Tuesday, October 13, 2015

On Feeling Different

For some reason most of my life I have felt different and even inferior to others. 

Most women are always comparing our looks to other women.  I always felt inferior to the girls in school who had the stylish clothes and the perfect hair and the perfect make up.  I always felt inferior to the rich kids since my family was never that rich.  I felt inferior to my fellow basketball players who got more time playing and performed better in games. 

I'm not entirely sure where this inferiority complex came from.  I suppose all people struggle with this at times.  Rick Warren's advice is that to have happiness we need to just stop comparing ourselves to others completely.  That is a very good tip for sure. 

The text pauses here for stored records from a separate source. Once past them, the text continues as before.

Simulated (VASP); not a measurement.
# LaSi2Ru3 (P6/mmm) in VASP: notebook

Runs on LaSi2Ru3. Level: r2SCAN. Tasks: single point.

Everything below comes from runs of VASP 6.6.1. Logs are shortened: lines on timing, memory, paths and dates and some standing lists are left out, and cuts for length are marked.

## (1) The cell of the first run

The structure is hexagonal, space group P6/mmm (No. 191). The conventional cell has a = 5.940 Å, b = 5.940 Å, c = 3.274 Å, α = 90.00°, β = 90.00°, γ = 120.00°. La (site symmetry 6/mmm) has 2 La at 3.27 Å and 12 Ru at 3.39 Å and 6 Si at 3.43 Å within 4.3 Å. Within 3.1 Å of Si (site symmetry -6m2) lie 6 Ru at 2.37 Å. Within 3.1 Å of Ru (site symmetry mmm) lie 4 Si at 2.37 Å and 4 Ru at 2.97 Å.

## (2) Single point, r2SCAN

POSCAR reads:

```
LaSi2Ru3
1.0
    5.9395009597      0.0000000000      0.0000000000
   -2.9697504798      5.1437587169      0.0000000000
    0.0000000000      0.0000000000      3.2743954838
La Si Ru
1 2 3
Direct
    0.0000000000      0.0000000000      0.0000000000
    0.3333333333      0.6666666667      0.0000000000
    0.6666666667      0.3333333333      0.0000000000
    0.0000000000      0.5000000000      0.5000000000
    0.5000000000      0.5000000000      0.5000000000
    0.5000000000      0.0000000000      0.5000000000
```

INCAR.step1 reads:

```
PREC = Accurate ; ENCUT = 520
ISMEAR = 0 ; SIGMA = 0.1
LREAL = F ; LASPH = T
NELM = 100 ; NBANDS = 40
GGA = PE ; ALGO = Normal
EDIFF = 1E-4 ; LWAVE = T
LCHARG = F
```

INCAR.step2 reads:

But by nature we always want to see how we measure up to those around us.  School mainly raises us and programs us to do this, thanks to the grading system.  You always know where you stand compared to others based on your grades on tests, homework and in the class.  Teachers generally have favorites so you know how you rank in their eyes. 

My mom and dad struggled with this feeling of inferiority to others so maybe I just picked it up from them and mirrored their insecurities.  Who knows. 

I had a few things going for me though.  I was always coordinated in sports, so P.E. and recess felt like my time to shine somewhat.  That was the time when I always felt better about myself.  I also generally was successful on tests etc. so that helped to boost my confidence as well. 

I always had friends, at least a couple.  I can't remember a time when I didn't have any friends.  I was very lucky to always have a big brother to hang out with. 

But something about me just felt different.  For the most part I felt that I didn't fit in. 

I was talking to my mom earlier and analyzing the fact that I have never wanted to let myself succeed too much in anything.  I think partly I always had a fear of success because I had a fear of becoming prideful.  I saw that the people who were at the top in any area of life, grades, looks, friends, sports, and that they were stuffed with pride.  I didn't want to be like that and I didn't want to be the jerks that they appeared to be.  So I preferred to not shine too much and to not perform overly well. 

In a book I read by John Eldridge he was saying that we don't fear our failure as much as we fear our own success.  We fear shinning too brightly.  For one because that can evoke jealousy in others and create enemies for ourselves, so that makes sense.  It's much easier to just be average and mediocre, then you don't attract any attention.  Granted some attention will be good but some will be bad. 

So most of us prefer to just coast through life and take the easy road.  We prefer to blend in and be just like everyone else, because it feels more safe. 

In the movie the Dead Poet's Society, Robin Williams illustrates this to his class by having them do a walking exercise.  He notes that after awhile they all start to walk in sync.  This is what we do in life, because our desire to conform and blend in is so great. 

We don't like to feel different from others.  But the fact is, we are all different.  God made each of us unique.  So I suppose the ideal thing to do is to focus on what unique things about us are good, rather than focus on the unique things about us that we don't like.  If we were like everyone else where would the fun in that be?  We wouldn't have anything special to contribute to society.  But it is because we are different from others that we have something to contribute.  Amen. 

My grandma always used to tell me, "You are special and God made something for you to do that nobody else can do."  So what is your special thing that God made for you to do?  I hope you find out soon. :)  God made you special too, for a purpose.  May God give you wisdom on how you can contribute to the world and the confidence to do so. God bless!